UK National Debt Breaches 100% of GDP for First Time Since 1961

Rocketing interest rates and inflation drove UK government debt above 100% of GDP for the first time since 1961, dealing a blow to Prime Minister Rishi Sunak’s pledge to get it falling and denting hopes for tax cuts in the build up to an expected general election next year.

(Bloomberg) — Rocketing interest rates and inflation drove UK government debt above 100% of GDP for the first time since 1961, dealing a blow to Prime Minister Rishi Sunak’s pledge to get it falling and denting hopes for tax cuts in the build up to an expected general election next year.

The bleak milestone was passed as spending exceeded revenue by £20 billion ($25.5 billion) in May, more than private-sector economists and the independent Office for Budget Responsibility had forecast.

 

It left the budget deficit in the first two months of the fiscal year at £42.9 billion – £2.1 billion more than the OBR projected and almost double the same point last year.

The figures make it hard for Sunak to deliver the big tax cuts many Conservatives say are needed if the party if to avoid a defeat at the next general election. Opinion polls show the Tories consistently trailing the opposition Labour Party by double digits. 

The data from the Office for National Statistics showed the overshoot was driven almost exclusively by factors related to the inflation crisis, which has prompted the Bank of England to raise rates from 0.1% to 4.5% since the end of 2021.

Support for household energy bills in May cost £3.6 billion, and inflation-indexing of benefits added £2.9 billion to welfare spending.

Striking public-sector workers secured bigger pay deals than planned, with wage costs for May £3.4 billion higher than last year – largely due to the National Health Service settlement.

Debt-servicing costs, which have driven up spending as galloping inflation pushed up payments on bonds tied to the Retail Prices Index, were slightly lower than a year earlier at £7.7 billion. That was still £700 million more than the OBR forecast at the time of the March budget. 

Spending overall was higher than forecast for May and, in a worrying sign for the growth outlook, reveipts were slightly below expectations.

The EY ITEM Club said borrowing this year is now likely to be £20 billion higher than the £132 billion predicted by the OBR. Unless the spike in market rates reverses, the government is likely to be “in breach of its fiscal rules,” the forecasting body said.

 

The government had just £6.5 billion of headroom against its rule that debt must be falling as a share of GDP by the fifth year of the forecast in its March budget. Every percentage point increase in borrowing costs adds around £20 billion and market rate projections are currently around 1% higher than in March.

Chancellor of the Exchequer Jeremy Hunt said: “It would be manifestly unfair to leave future generations with a tab they cannot repay. That’s why we have taken difficult but necessary decisions to balance the books in order to halve inflation this year, grow the economy and reduce debt.”

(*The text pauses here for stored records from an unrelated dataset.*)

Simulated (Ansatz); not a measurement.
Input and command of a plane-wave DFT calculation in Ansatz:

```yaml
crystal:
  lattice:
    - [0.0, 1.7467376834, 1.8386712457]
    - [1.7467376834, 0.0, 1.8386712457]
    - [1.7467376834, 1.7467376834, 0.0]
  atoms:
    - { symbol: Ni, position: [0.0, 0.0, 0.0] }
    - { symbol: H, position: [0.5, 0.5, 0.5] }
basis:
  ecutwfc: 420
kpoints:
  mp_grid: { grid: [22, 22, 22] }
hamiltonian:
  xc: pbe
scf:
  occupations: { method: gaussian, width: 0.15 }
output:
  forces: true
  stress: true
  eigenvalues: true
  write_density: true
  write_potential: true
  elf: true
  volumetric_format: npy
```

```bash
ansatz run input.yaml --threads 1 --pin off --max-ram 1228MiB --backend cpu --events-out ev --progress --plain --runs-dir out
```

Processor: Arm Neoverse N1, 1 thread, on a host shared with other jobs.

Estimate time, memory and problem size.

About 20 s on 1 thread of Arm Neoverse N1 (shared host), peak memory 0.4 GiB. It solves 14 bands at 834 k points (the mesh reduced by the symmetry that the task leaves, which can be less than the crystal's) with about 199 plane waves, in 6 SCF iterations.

Ruth Gregory, deputy chief UK economist at Capital Economics, said the figures “cast further doubt on the chancellor’s ability to unveil big pre-election tax cuts while still meeting his fiscal rules” and that any giveaway “may be modest or swiftly reversed.”

Martin Beck, chief economic advisor to the EY ITEM Club, said a Conservative government was likely to pile on austerity in the years following the election, which must be held by January 2025 at the latest

“The chancellor would likely respond by adding more post-election spending cuts on top of a spending squeeze that already looks challenging. So the true medium-term path for fiscal policy is unlikely to emerge until the first Budget after the election,” he said.